Decode the given audio and return a file-like object for reading the samples, as well as a process object.

Parameters:

infile : str: Name of the audio sound file to decode.
fmt : {‘f32le’, ‘s16le’}, optional: Format of the samples: - ‘f32le’ for float32, little-endian, - ‘s16le’ for signed 16-bit int, little-endian.
sample_rate : int, optional: Sample rate to re-sample the signal to (if set) [Hz].
num_channels : int, optional: Number of channels to reduce the signal to.
skip : float, optional: Number of seconds to skip at beginning of file.
max_len : float, optional: Maximum length in seconds to decode.
buf_size : int, optional: Size of buffer for the file-like object: - ‘-1’ means OS default (default), - ‘0’ means unbuffered, - ‘1’ means line-buffered, any other value is the buffer size in bytes.
cmd : {‘ffmpeg’,’avconv’}, optional: Decoding command (defaults to ffmpeg, alternatively supports avconv).

Returns:

pipe : file-like object: File-like object for reading the decoded samples.
proc : process object: Process object for the decoding process.

Notes

To stop decoding the file, call close() on the returned file-like object, then call wait() on the returned process object.

madmom.io.audio.decode_to_memory(infile, fmt='f32le', sample_rate=None, num_channels=1, skip=None, max_len=None, cmd='ffmpeg')[source]¶

Decode the given audio and return it as a binary string representation.

Parameters:

infile : str: Name of the audio sound file to decode.
fmt : {‘f32le’, ‘s16le’}, optional: Format of the samples: - ‘f32le’ for float32, little-endian, - ‘s16le’ for signed 16-bit int, little-endian.
sample_rate : int, optional: Sample rate to re-sample the signal to (if set) [Hz].
num_channels : int, optional: Number of channels to reduce the signal to.
skip : float, optional: Number of seconds to skip at beginning of file.
max_len : float, optional: Maximum length in seconds to decode.
cmd : {‘ffmpeg’, ‘avconv’}, optional: Decoding command (defaults to ffmpeg, alternatively supports avconv).

Returns:

samples : str: Binary string representation of the audio samples.

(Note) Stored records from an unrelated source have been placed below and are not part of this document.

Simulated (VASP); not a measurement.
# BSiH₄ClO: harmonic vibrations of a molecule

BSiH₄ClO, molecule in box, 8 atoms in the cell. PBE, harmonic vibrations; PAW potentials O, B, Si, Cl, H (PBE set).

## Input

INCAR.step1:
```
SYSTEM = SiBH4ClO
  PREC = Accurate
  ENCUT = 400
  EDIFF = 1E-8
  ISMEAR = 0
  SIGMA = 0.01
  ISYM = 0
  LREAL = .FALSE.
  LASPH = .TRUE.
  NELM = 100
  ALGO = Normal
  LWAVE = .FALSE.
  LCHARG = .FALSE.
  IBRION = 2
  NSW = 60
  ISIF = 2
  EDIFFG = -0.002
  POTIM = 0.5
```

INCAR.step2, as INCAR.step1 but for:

madmom.io.audio.get_file_info(infile, cmd='ffprobe')[source]¶

Extract and return information about audio files.

Parameters:	infile : str Name of the audio file. cmd : {‘ffprobe’, ‘avprobe’}, optional Probing command (defaults to ffprobe, alternatively supports avprobe).
Returns:	dict Audio file information.

madmom.io.audio.load_ffmpeg_file(filename, sample_rate=None, num_channels=None, start=None, stop=None, dtype=None, cmd_decode='ffmpeg', cmd_probe='ffprobe')[source]¶

Load the audio data from the given file and return it as a numpy array.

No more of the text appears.